They farther suppressed the material facts that the concern was not a Bank, that it had no trade domestic or foreign, or investments, or that its capital was very small. Witness after witness has declared that if those representations had not been made to him, or if he had been told that his money would go towards the payment of prior depositors or that he would be paid from the money of subsequent depositors, he would not have made any deposit. Some witnesses have added that while there was large-scale propaganda by the promoters of the firm there was no counter propaganda on behalf of the State, hence they had no reason to disbelieve the representations which were made. Witnesses have also stated that if the aforementioned material facts had not been kept concealed from them they would have refused to make deposits.
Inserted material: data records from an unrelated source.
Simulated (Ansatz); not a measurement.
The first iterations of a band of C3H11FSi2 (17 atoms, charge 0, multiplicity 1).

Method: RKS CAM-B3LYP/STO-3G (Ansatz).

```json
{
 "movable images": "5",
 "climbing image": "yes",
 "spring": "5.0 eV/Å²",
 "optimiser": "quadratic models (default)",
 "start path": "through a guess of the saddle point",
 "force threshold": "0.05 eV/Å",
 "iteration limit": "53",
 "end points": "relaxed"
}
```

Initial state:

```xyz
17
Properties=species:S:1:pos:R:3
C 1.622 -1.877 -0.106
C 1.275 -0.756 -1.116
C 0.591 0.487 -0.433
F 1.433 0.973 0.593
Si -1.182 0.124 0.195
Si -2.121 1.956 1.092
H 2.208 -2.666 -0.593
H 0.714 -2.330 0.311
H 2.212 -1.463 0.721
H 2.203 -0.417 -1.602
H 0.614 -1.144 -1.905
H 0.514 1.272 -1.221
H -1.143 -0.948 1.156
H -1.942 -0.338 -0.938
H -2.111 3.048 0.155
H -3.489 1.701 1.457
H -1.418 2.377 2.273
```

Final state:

Added to all this is the fact that although they had over Rs. 6,700/- in their hand even after the police raid, the proprietors of the firm scarcely paid any one but on the contrary refused payment to those who approached them. Consequently they cannot be heard to say that they acted in good faith. Other evidence of their mala fides is furnished by their obtaining false declarations from! depositors on the application forms, and bv making different representations to different persons. These circumstances lead irresistibly to the conclusion that each deposit was obtained by cheating and thereby dishonestly inducing the person concerned to deliver his deposit money to the firm. The offence under Section 420 I. P. C. is clearly established.

25. Turning now to the charge of criminal conspiracy, we find that Section 120A, I. P. C. provides that when two or more persons agree to do, or cause to be done, (1) an illegal act, (2) an act which is not illegal by illegal means, such an agreement is designated a criminal conspiracy, while Section 120B enacts that whoever is party to a criminal conspiracy to commit an offence punishable with death, transportation or rigorous imprisonment for a term of two years or upwards, shall be liable to punishment.

The essence of criminal conspiracy is an agreement to do an illegal act, for instance, commit cheating. Such an agreement can be proved either by direct evidence or by circumstantial evidence or by both. If is not necessary that there should be express proof of the agreement, for from the acts and conduct of the parties the agreement can be inferred. For instance, if it can be proved that the accused pursued by similar acts the same object often by the same means, one performing one part of the act and the other another part of the same act, so as to complete it with a view to the attainment of the object which they were pursuing, the courtwill be at perfect liberty to conclude that they had conspired together to effect that object.

Proved acts of cheating by various persons belonging to one group at various timers at various places by the same devices would furnish strong evidence of the existence of a conspiracy to cheat, as also of the membership of those persons of the conspiracy. In the case before us there is no direct evidence of a conspiracy to cheat. But the conclusion from the circumstantial evidence is unmistakable. Here we have a partnership firm, Bharat Helpers, started as a Bank. Its capital was trifling. It had no investments or trade. It promised incredibly high profits on deposits. A large number of persons made deposits at one or the other of its three branches.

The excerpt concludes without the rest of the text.